It sounds simple, and it is: nothing more than chicken, olive oil, rosemary, lemon, and garlic. But when chef Evan Kleiman began serving this rustic Italian-style roast chicken at Los Angeles’s Angeli Caffe back in 1984, it turned out to be everything her customers were craving—honest food prepared with minimal fuss. Serve with rice or buttered noodles.
1 3½ -lb. chicken, cut into 8 pieces
½ cup extra-virgin olive oil
½ cup fresh rosemary leaves
¼ cup fresh lemon juice
10 cloves garlic, thinly sliced
1 lemon, peel removed, pith and pulp chopped Kosher salt and freshly ground black pepper, to taste
Serves 4
1. Toss the chicken pieces with the olive oil, rosemary, lemon juice, garlic, lemon, and salt and pepper to taste in a bowl. Marinate for about 1 hour.
2. Heat the oven to 475°F. Arrange the chicken in a 9 x 13-inch baking dish and add the remaining marinade. Roast, turning once, until cooked through, 30–40 minutes.
3. Divide chicken between 4 plates and serve.

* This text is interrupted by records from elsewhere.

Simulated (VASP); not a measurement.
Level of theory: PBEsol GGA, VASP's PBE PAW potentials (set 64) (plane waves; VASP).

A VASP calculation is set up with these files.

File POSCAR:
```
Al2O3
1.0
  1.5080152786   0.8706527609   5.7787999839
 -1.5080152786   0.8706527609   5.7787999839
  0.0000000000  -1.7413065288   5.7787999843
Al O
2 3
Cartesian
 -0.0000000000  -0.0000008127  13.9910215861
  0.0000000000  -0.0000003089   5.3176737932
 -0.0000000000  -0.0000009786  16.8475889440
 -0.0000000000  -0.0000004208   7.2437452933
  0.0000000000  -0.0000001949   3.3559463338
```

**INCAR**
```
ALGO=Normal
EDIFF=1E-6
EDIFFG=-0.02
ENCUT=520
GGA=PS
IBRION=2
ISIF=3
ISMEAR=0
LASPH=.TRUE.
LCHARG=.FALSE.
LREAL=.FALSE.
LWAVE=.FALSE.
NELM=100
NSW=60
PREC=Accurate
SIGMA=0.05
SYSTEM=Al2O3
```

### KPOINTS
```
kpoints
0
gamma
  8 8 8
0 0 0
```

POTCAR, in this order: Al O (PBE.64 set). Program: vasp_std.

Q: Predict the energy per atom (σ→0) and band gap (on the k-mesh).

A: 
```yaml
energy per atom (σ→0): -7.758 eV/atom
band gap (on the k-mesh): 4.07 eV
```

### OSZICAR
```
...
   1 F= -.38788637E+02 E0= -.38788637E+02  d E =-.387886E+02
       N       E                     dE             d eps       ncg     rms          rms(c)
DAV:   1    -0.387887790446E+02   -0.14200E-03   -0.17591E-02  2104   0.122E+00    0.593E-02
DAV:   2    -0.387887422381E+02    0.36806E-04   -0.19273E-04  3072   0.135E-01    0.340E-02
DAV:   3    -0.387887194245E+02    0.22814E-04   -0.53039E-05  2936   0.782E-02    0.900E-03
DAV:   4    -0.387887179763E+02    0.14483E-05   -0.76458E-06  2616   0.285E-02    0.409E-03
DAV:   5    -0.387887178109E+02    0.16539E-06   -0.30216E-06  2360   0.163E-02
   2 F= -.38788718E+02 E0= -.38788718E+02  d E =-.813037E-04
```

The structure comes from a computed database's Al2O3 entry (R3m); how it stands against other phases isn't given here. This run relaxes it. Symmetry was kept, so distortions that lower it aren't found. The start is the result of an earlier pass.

Want to get to know your community? Open a neighborhood restaurant, and be lucky enough to have it stick around for a couple of decades. My little place in Los Angeles, Angeli Caffe, has been in business since 1984 on the wacky end of Holly-wood’s Melrose Avenue. The space was a former screen door shop that my partners and I turned into a restaurant with very little money and lots of good will. At the beginning, we were hip, so hip, feeding a generation of partying boomers who were eating out every night. But over the years, I watched our customers go from dancing fools to sleep-deprived new parents to mature stewards of a younger generation of tattooed hipsters. When I was growing up in L.A. in the 1960s, there was nowhere to get food like this; you couldn’t even buy fresh basil at the supermarket. It wasn’t until I went to Italy that I discovered the simple goodness of dishes like lemony roast chicken, dishes that most of us take for granted today. Opening Angeli was my way of bringing that kind of beautiful comfort food home, and connecting with the people I prepare it for.